Clifford Attractors

Attributed to Cliff Pickover

Graphics by Paul Bourke
February 2004

See also Peter de Jong attractors
Contribution by Paul Richards including source code.


Definition
xn+1 = sin(a yn) + c cos(a xn)
yn+1 = sin(b xn) + d cos(b yn)
where a, b, c, d are variables that define each attractor.

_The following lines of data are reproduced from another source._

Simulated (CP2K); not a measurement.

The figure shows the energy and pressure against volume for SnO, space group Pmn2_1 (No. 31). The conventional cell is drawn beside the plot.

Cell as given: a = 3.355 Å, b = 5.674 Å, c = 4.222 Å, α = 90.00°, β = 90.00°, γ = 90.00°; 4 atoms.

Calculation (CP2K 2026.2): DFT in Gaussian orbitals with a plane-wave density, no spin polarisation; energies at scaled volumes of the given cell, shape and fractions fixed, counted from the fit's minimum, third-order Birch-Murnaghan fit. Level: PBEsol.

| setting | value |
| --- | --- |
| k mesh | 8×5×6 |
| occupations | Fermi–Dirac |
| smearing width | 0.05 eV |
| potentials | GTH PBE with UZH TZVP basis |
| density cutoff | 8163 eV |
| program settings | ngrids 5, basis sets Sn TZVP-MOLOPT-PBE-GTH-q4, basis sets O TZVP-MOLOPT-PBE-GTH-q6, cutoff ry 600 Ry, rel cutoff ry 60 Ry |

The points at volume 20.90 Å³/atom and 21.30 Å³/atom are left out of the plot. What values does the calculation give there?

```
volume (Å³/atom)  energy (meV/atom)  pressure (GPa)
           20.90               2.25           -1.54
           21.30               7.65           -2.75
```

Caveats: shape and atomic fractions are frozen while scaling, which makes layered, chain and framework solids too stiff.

a = -1.4, b = 1.6, c = 1.0, d = 0.7



a = 1.6, b = -0.6, c = -1.2, d = 1.6



a = 1.7, b = 1.7, c = 0.6, d = 1.2



a = 1.5, b = -1.8, c = 1.6, d = 0.9



a = -1.7, b = 1.3, c = -0.1, d = -1.2



a = -1.7, b = 1.8, c = -1.9, d = -0.4



a = -1.8, b = -2.0, c = -0.5, d = -0.9


Question: How are the colour effects here achieved?
Answer: The main thing happening here is that I don't draw the attractor to the final image. Rather I create a large grid of 32 bit (int or float) and instead of drawing into that in colour I evaluate points on the attractor and just increment each cell of the grid if the attractor passes through it. So it's essentially a 2D histogram for occupancy. One wants to evaluate the attractor much more/longer than normal in order to create a reasonable dynamic range and ultimately smooth colour gradients. I then save this 2D grid, the process of applying smooth colour gradients comes as a secondary process ... better than trying to encode the right colour during the generation process. One can even just save the grid as a 16 or 32 bit raw, open in PhotoShop and apply custom gradient maps there.
Of course this is "just" a density mapping of the histogram and doesn't immediately allow for colouring based upon other attributes of the attractor path, such as curvature. But such attributes can be encoded into the histogram encoding, for example the amount added to a cell being a function of curvature.